With regard to the condition of salvation, it may be remembered that I allow, not only faith, but likewise holiness or universal obedience, to be the ordinary condition of final salvation . . . At what time soever faith is given, holiness commences in the soul. For that instant `the love of God’ (which is the source of holiness) `is shed abroad in the heart’. (A Farther Appeal, 1745, Works, London: 1831, VIII, 68 ff.)
Suffer me to warn you of another silly, unmeaning word: Do not say, ‘I can do nothing’. If so, you know nothing of Christ; then you have no faith: For if you have, if you believe, then you `can do all things through Christ who strengtheneth you’. You can love him and keep his Commandments. (A Blow at the Root, 1762, Works, X, 369)
1. God works in us – therefore man can work. Prevenient grace is accorded to all. 2. God works in you – therefore you must work. You must work together with Him, or He will cease Working. (Working Out Our Own Salvation, 1788, Works, VI, 511 ff.)

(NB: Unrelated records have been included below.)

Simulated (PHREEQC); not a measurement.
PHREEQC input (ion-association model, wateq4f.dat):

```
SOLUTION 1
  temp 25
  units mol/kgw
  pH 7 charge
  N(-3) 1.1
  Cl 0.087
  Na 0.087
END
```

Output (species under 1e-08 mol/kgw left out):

Wesley himself claimed to teach nothing but justification by faith. But he was not satisfied, like the pietists before him. with bringing sanctification and justification into the closest possible relation, after the Calvinist formula he was fond of recalling. More penetrating than any of his predecessors, he criticised Luther’s opposition of faith to works as a sophistry. As early as the year 1739, when he started on his new course of action, he denounced what he called Luther’s ‘mania of solifideism’. Luther’s commentary on the epistle to the Galatians, with its unbalanced depreciation of the divine Law, was in his view more likely to be pernicious than beneficial in its results. His reason was that the holiness of Christ should by no means be opposed to the holiness accessible to the Christian, but, rather, be represented as its unique source.
Far from admitting, therefore, that the epistle of St. James deserved to be called an ‘epistle of straw’ [Luther’s phrase], he called it ‘the great antidote Against the poison’ of a justification which required no moral change in the Christian . . .’
Wesley . . . taught more and more clearly that since the great effect of conversion was the regeneration by grace of the human will, the human will ought to work for its own salvation, and make daily progress, otherwise, even if the conversion was real in the beginning, it would become ineffective, through want of perseverance. (Louis Bouyer, The Spirit and Forms of Protestantism, translated by A. V. Littledale, London: Harvill Press, 1956, 221-222)
Note that the opinions date from throughout his long ministry, so it doesn’t look like much changed in any fundamental sense, though I’m sure Wesley’s thought developed.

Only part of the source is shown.